Skip to content

Checkpoint Warm Restart

Phase 6.4

Cold restart (Phase 6.2) reloads a fiber from its immutable .npk image — it starts from main(). Warm restart resumes from a saved snapshot — registers, call chain, and optionally domain state. The fiber picks up where it left off.

Design Principles

  1. The kernel saves the hard parts. Registers, stack, CSpace epoch — mechanical, deterministic, every fiber gets this for free. No fiber author involvement required.
  2. The fiber saves the domain parts. A navigation error accumulator, a partial spectrometer dataset, a protocol state machine — only the fiber knows what matters. It serializes its own state via a syscall.
  3. Save trigger is a syscall, not a timer. The fiber calls sys_checkpoint() at application-defined safe points. A fiber knows when its state is consistent better than any kernel heuristic. Timer-driven checkpoints risk snapshotting half-updated structures.
  4. Dual-copy with independent BLAKE3 hashes. A single corrupted checkpoint is worse than no checkpoint — you restore into corruption that doesn't crash, just silently misbehaves. Two copies, each verified. Both fail → cold restart. (BLAKE3 instead of XXH64 because checkpoint corruption leads to silent misbehavior in restored state — a stronger hash is warranted. The BEB uses XXH64 because its threat model is bitflip detection, not prevention of silent restore into corrupted state.)
  5. 32KB hard cap on application blob. Non-negotiable. A runaway fiber cannot blow the memory budget. The kernel returns CHECKPOINT_TOO_LARGE; the fiber decides what to cut.

Architecture

Fiber calls sys_checkpoint(blob_ptr, blob_len)

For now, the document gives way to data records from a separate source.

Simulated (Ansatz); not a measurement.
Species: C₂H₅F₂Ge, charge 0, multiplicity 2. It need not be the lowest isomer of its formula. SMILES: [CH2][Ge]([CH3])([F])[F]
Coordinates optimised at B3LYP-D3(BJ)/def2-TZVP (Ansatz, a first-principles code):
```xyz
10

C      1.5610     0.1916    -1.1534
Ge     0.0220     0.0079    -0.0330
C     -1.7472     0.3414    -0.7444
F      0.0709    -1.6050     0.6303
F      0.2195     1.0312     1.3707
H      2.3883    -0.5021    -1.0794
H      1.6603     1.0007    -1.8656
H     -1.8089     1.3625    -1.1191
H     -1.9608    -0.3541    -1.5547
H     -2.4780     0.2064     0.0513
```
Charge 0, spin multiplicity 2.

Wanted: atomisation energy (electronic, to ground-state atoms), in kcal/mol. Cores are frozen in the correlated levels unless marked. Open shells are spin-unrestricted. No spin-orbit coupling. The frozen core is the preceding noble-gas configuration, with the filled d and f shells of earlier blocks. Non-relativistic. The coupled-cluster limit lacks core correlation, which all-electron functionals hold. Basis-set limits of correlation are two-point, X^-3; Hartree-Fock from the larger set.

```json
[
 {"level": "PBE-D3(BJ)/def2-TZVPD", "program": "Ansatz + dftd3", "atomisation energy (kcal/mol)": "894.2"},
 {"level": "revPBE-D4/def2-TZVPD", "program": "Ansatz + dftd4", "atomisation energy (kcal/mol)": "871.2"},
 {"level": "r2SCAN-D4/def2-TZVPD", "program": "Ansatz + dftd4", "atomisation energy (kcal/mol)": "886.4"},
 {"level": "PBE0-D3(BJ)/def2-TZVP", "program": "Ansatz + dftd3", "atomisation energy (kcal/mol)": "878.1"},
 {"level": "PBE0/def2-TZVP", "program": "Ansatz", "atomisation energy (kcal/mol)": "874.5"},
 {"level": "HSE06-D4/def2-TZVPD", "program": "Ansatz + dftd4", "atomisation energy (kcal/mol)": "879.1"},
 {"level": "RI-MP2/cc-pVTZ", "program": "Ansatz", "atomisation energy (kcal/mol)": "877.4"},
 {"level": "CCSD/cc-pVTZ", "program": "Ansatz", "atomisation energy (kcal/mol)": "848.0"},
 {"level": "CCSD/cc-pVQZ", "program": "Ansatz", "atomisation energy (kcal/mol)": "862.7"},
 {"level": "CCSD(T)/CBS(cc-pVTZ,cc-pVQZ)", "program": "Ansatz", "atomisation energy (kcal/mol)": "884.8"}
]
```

L1 captures trap frame (registers) + copies stack + copies blob

L1 computes BLAKE3 over entire checkpoint

L1 writes to Copy A, then Copy B (dual-copy)

L1 emits CheckpointWrite(64) STL event

Returns to fiber — zero downtime

            ─── later, on panic ───

respawn_fiber() called

Sterilize (CSpace revoke, TLB flush)

Verify .npk signature (Ed25519)

Reload ELF from immutable image (fresh code)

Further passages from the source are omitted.